Screens Might Bad for Mental Health

Psychologists can’t seem to agree on what technology is doing to our sense of well-being. Some say digital devices have become a bane of modern life; others claim they’re a balm for it. Between them lies a shadowy landscape of non-consensus: As the director the National Institutes of Health recently told Congress, research into technology’s effects on our thoughts, behaviors, and development has produced limited—and often contradictory—findings.

As if that uncertainty weren’t vexing enough, many of those findings have sprung from the same source: Giant data sets that compile survey data from thousands or even millions of participants. “The problem is, two researchers can look at the same data and come away with completely different findings and prescriptions for society,” says psychologist Andrew Przybylski, director of research at the Oxford Internet Institute. “Technological optimists tend to find positive correlations. If they’re pessimists, they tend to find negative ones.”

In the latest issue of Nature Human Behavior, Przybylski and coauthor Amy Orben use a novel statistical method to show why scientists studying these colossal data sets have been getting such different results and why most of the associations researchers have found, positive and negative, are very small—and probably not worth freaking out about.

Consider the Millennium Cohort Study. A long-term study on the health outcomes of kids born in the UK in 2000 and 2001, the survey contains dozens of questions whose answers a researcher could reasonably interpret as relevant to a person’s well-being.¹ Those questions span topics as disparate as self-esteem, suicidal thoughts, and overall life satisfaction. “But different researchers have different conceptions of well-being and can choose different questions to fit that conception,” Orben says.

Whether they realize it or not, a researcher who chooses to focus only on certain questions is making a decision to pursue one analytical path at the exclusion of many, many others. How many? In the case of the MCS, combining the survey’s questions on well-being with those on things like TV watching, videogame habits, and social media use produces a total of 603,979,752 analytical paths a researcher could take. Combine them with questions directed to the caregivers of study participants, and that figure balloons to 2.5 trillion.

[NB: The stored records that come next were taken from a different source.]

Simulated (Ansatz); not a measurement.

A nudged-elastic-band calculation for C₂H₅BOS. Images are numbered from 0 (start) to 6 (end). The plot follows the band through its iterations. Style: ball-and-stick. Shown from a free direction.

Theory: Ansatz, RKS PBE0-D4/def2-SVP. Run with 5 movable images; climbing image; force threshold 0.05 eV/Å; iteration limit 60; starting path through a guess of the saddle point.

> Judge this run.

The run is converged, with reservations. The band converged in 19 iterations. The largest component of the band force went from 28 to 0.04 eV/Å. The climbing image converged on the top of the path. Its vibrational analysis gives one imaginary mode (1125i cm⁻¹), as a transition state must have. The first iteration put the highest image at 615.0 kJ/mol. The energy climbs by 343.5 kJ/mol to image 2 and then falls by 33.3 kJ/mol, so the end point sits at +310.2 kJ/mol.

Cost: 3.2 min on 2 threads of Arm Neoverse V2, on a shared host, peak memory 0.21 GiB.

Granted, the vast majority of those 2.5 trillion results are not all that interesting. But the sprawling nature of these data sets allows for associations to emerge that are technically statistically significant but are very, very small. In science, large sample sizes are generally considered to be a good thing. Yet when you combine the large number of analytical paths afforded by subjective survey questions with an enormous number of survey participants, it opens the door to statistical skullduggery like p-hacking—the practice of fishing for favorable results in a large set of data.

“Researchers will essentially torture the data until it gives them a statistically significant result that they can publish,” Przybylski says. (Not all researchers who report such results do so with the intention to deceive. But researchers are people; science as an institution may strive for objectivity, but scientists are nevertheless susceptible to biases that can blind them to their misuse of data.) “We wanted to move past this kind of statistical cherry-picking. So we decided to look for a data-driven method to collect the whole orchard, all at once.”

Przybylski and Orben found that method in a statistical tool called specification curve analysis. Rather than investigate a single analytical path through the Millenium Cohort Study, SCA allowed them to investigate 20,000 of them. It also permitted them to probe all 41,338 paths through two other large-scale data sets, called Monitoring the Future and the Youth Risk and Behaviour Survey, that are commonly used to assess the association between digital habits and adolescent well-being.

The result was a series of visualizations that map the wide gamut of potential effects researchers could detect in the three repositories, and they reveal several important things: One, that small changes in analytical approach can lead to dramatically different findings along that spectrum. Two, that the correlation between technology use and well-being is negative. And three, that this correlation is very, very small, explaining—at most—0.4 percent of the variation in adolescent well-being.

To put it in perspective, the researchers compared the link between technology use and adolescent well-being to that of other factors examined by the large-scale data sets. “Using technology is about as associated with well-being as eating potatoes,” Przybylski says. In other words: hardly at all. By the same logic, bullying had an effect size four times greater than screen use. Smoking cigarettes? 18 times. Conversely, getting enough sleep and eating breakfast were positively associated with adolescent well-being at a magnitude 44 and 30 times that of technology use, respectively.

Put another way: Technology’s impact on well-being might be statistically significant, but its practical significance—according to existing data sets—appears negligible. “The level of association documented in this study is incongruent with the level of panic we see around things like screen time,” says University of California Irvine psychologist Candice Odgers, who researches how technology affects kids’ development and was unaffiliated with the study. “It really highlights the disconnect between conversations in the public sphere and what the bulk of the data are showing us.”

What the study doesn’t do is close the book on questions surrounding technology’s effects. Instead, it highlights the need for more nuanced questions. Not all screen time is created equal, but most studies to date treat it as monolithic. “That’s like asking if food is good or bad for you, and in the end, questions like that will never help us,” Orben says. “We need to stop the debate about the effect of generic tech use on well-being and open space for more and better research about the kind of technologies people are using, who’s using them, and how.”